First of all, there were a couple of things said that in my view need to be corrected.
Mr. Ellis of the St. John's Board of Trade, I worked in the global financial markets for about 23 years before I came to Ottawa. I have read probably every budget for a long, long time.
If I look at our fall economic statement where we introduced the accelerated investment incentive, which brought down the marginal tax rate on investing in Canada on a dollar basis to lower than the United States, I would be remiss if I wouldn't say that I totally disagree with your statement earlier on the competitiveness of the Canadian economy.
If you look at the FDI numbers here in Canada and the flow and the stock level, they are both exceptionally strong. If you look at recent announcements, be they in the Alberta industrial heartland or on the technology side in downtown Toronto or Waterloo, or the area I represent, it's very strong.
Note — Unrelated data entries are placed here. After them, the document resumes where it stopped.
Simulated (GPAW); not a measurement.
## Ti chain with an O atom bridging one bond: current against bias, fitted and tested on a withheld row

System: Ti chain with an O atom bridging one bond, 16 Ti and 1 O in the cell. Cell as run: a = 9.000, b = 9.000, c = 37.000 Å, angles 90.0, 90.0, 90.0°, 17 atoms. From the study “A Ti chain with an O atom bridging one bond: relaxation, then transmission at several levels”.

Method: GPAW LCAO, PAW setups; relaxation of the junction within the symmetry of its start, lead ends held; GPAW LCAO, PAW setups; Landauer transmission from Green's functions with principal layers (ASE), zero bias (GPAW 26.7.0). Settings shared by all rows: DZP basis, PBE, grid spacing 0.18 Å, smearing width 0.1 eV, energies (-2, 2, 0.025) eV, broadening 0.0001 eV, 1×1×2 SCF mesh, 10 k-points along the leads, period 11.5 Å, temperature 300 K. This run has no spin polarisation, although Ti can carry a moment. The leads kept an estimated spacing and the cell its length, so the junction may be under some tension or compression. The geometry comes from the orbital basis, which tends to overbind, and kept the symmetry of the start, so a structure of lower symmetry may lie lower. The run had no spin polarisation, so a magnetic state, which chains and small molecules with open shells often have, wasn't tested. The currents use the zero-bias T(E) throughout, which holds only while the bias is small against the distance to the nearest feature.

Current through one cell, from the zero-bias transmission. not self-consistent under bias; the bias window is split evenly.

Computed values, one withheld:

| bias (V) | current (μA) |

There were 548,000 job vacancies at the end of the year, a 40-year low in the unemployment rate. Our debt-to-GDP ratio continues to decline. The servicing costs of the debt continue to decline. We've lifted 825,000 Canadians out of poverty. We've created over 900,000 new jobs, the majority full-time, private sector. We have an immigration system where now, if a high-tech firm needs someone, they can bring him or her in within two weeks.
I'm not going to allow you to respond, because I'm going to move on in a second.
If I look during the Harper years, they took a surplus into a deficit before the global financial crisis hit. On that front, I was sort of shocked. We led the G7 in growth in 2017. I can continue and go on and on.